The analogy was a good one.
Since the Aussies signed up to a free trade deal with the world's third largest economy Japan three years ago beef imports from this country to that market have dropped by 36 percent.
That decline was likely to continue without the new international trade deal with the impossible acronym CPTPP.
The simple old Trans Pacific Partnership had "comprehensive and progressive" added to its handle by the Canadian Prime Minister Justin Trudeau after he threw an inexplicable hissy fit in Vietnam last year when he walked out on the signing.
Crowing about the benefits and how the Aussies are getting the jump on us in the Japanese market was David Parker who a year ago would have been scolded for saying such a thing in public.
His then leader Andrew Little banned his colleagues from singing the TPP's praises, essentially because it'd become National's claim to fame.
It was right up there with his gagging order on his colleagues praising the flag change that had been Labour policy for decades.
Labour claimed then that the agreement would cost five to six thousand jobs and our sovereignty would be lost, but all that's changed because a plug's been put in what they saw as God's Own going down the sink hole.
All the bad bits of the agreement have been "suspended" meaning that if Donald Trump has another rush of blood to the head they could conceivably be back on the table again.
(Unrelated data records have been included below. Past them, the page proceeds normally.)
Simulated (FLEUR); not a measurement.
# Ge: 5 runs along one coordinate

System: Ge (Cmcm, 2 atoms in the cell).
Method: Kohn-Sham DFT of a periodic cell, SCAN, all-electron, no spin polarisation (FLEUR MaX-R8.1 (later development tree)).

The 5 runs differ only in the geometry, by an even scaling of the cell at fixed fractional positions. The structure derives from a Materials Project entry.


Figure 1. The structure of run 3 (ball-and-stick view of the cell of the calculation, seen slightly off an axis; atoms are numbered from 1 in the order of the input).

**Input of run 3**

It's unlikely that would happen, although with Trump no-one would be willing to put money on it.
The most irksome aspect for opponents of the agreement was the ability of multinational companies to sue the Government on the international stage if it's decisions impacted on their bottom line.
Parker talked about "side letters" being signed by countries who've agreed not to go down that path with us but wouldn't say how many of these secret missives are in the mail or who wrote them.
Apparently we'll be told that when they all put pen to paper in Chile in a fortnight's time.
Even one of the old agreement's arch critics Winston Peters, whose on record as saying it's like signing a blank cheque and it's all about America's best interests, has been converted on the road to the Beehive.
So we can all rest easy, and so we should.
Being part of the CPTPP is a no brainer for our blip on the radar screen.
As Parker rightly said to be part of a trade deal with the economic sumo wrestler Japan and with the other heavyweights, like Canada and Mexico, can't help but be good for this country's economy.